It was something that we later picked up in the scientific research that I'm gonna talk in the end of the episode . So the plants were not a big part of the combustible mixture on the wall . The felt pouches were breaking out and falling out from the facade , so also not a very significant contributor to a fire . But the boards were still there .

So once we had the fire reach some sort of connection between two PVC boards and in some ways spread to the backside of the wall . You can imagine what happened Fire in the cavity , plastics , huge flames , a lot of smoke , very bad outcome of the fire test .

This meant that the solution as proposed was kind of dangerous and we wouldn't like to have this type of solution in the building .

But having in mind what we've researched with Matt Boner and during our post-Kresnik follow-up , we actually discussed that in the podcast I think it was episode four , very early episode in the show where we've discussed these experiments .
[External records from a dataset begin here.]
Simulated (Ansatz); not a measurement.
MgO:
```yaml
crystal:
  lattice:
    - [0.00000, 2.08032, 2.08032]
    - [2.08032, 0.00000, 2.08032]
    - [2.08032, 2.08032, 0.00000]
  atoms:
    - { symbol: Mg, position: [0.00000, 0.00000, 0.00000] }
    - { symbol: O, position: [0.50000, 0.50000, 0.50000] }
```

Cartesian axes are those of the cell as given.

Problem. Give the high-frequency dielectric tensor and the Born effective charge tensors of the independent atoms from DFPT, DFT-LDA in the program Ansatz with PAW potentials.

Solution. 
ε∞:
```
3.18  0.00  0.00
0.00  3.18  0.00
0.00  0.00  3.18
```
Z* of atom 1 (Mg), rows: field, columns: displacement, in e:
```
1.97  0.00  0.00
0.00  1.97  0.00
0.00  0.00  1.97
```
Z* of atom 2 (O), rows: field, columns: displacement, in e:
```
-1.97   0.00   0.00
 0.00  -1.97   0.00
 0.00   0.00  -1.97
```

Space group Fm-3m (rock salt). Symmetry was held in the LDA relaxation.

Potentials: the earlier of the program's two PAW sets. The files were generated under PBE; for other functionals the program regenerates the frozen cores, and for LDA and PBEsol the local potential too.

In those experiments we had some really bad material combinations like combustible boards on combustible insulation , ones that you would really not like on your building . But we've built them in ways that we had no ventilation cavities .

We quite tightly fit them all together and the resulting fire performance of those systems was not really bad , like perhaps not ideal , you would have a fire of that facade , but it was not as dangerous as the ventilated facade fires .

So , having that in mind , I thought , okay , what makes this green facade that we have this combination of plants , felt pouches , pvc and a cavity ? What makes this dangerous ? So at this point we kind of knew that the pouches not a big deal . They probably meld and collapse sooner than they start burning and creating a big fire hazard Plants .

Okay , at that point we had no idea what the plants will bring , but we've estimated that the mass of plants on the facade is not going to be very huge .

We've also discussed it with the supplier of the Greenwell system that perhaps they should change some of the initial ideas about how the wall will look to reduce the amount of organic combustible material in them . So we've kind of optimized that by reducing the amount of organic content in the wall as well .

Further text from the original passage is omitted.